Pyrotechnia – Fire & Fury from 18th-Century Italy Concertos by Vivaldi, Tartini & Locatelli The Illyria Consort/Bojan Čičić (violin) Delphian DCD 34249 72:52 mins
Vivaldi took the notion of what the virtuosic violin concerto might be to new heights; and it was he who cultivated the idea of the extended show-stopping cadenza. Taking this as his starting point, Bojan Čičič pits himself against four virtuoso concertos from the Italian golden age, and pairs two by the ‘Red Priest’ with one each by the 20-years-younger Tartini and Locatelli. Three are in the dazzlingly bright key of D, while Tartini ratchets up a tone to E major, so have ‘aural sunglasses’ at the ready to counteract the glare. Reconstructed by Olivier Fourés, Vivaldi’s concerto ‘per Signora Anna Maria’ is a premiere recording.
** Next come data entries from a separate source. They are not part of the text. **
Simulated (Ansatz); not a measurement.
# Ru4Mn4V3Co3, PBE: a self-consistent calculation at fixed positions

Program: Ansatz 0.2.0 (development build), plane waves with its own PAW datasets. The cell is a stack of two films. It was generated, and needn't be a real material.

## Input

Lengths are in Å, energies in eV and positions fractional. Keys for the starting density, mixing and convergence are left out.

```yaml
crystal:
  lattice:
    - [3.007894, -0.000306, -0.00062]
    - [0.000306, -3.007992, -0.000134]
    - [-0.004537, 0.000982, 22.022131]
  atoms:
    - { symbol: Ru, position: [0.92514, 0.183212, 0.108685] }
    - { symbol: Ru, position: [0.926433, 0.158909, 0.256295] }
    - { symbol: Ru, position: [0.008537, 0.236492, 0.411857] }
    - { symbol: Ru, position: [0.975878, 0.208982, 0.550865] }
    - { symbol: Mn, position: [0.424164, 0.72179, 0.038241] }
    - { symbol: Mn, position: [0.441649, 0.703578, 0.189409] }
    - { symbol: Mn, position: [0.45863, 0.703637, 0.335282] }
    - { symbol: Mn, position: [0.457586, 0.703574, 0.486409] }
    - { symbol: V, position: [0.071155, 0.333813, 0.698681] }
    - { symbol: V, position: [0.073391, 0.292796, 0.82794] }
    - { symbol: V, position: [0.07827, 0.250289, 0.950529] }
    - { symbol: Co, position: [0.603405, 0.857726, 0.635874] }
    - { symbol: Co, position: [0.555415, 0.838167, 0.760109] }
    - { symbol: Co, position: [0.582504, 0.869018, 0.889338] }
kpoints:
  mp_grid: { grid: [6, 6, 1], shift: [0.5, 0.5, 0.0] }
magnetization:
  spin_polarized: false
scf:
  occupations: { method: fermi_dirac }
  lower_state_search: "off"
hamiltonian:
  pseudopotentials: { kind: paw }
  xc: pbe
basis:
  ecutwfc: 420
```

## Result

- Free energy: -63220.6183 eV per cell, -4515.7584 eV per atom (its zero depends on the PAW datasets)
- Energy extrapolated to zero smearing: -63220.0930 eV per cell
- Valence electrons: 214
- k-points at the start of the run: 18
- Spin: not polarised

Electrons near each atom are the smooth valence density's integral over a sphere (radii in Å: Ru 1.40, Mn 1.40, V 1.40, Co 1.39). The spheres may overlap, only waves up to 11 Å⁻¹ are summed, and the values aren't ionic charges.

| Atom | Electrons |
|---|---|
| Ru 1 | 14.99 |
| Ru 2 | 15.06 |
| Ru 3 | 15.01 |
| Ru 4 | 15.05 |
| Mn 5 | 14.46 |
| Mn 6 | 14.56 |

As leader of The Academy of Ancient Music (and director of the Illyria Consort), Čićić scarcely needs to prove his credentials through the medium of the virtuosic solo. The recording, instead, traces the impact of the capriccio-cadenza on the concerto form, and its evolution from shortish burst to the finale of Locatelli’s Op. 3 No. 12 (which, at 15 minutes, outlasts either of the Vivaldi concertos in their entirety – albeit with a lot of grandstanding gamely shouldered by the unflappable Čičič). In truth though, all three composers at times coast on compositional autopilot; and the ‘fire and fury’ of the disc’s title proves a hostage to fortune when, as in the first movement of Vivaldi’s Concerto RV205, there’s a sense of something being held back, the excitement contained. That said, the extravagantly ornamented Largo is delectably poised and ethereal, whilst Čičič makes characteristically light work of the scintillating capriccio repurposed from RV774.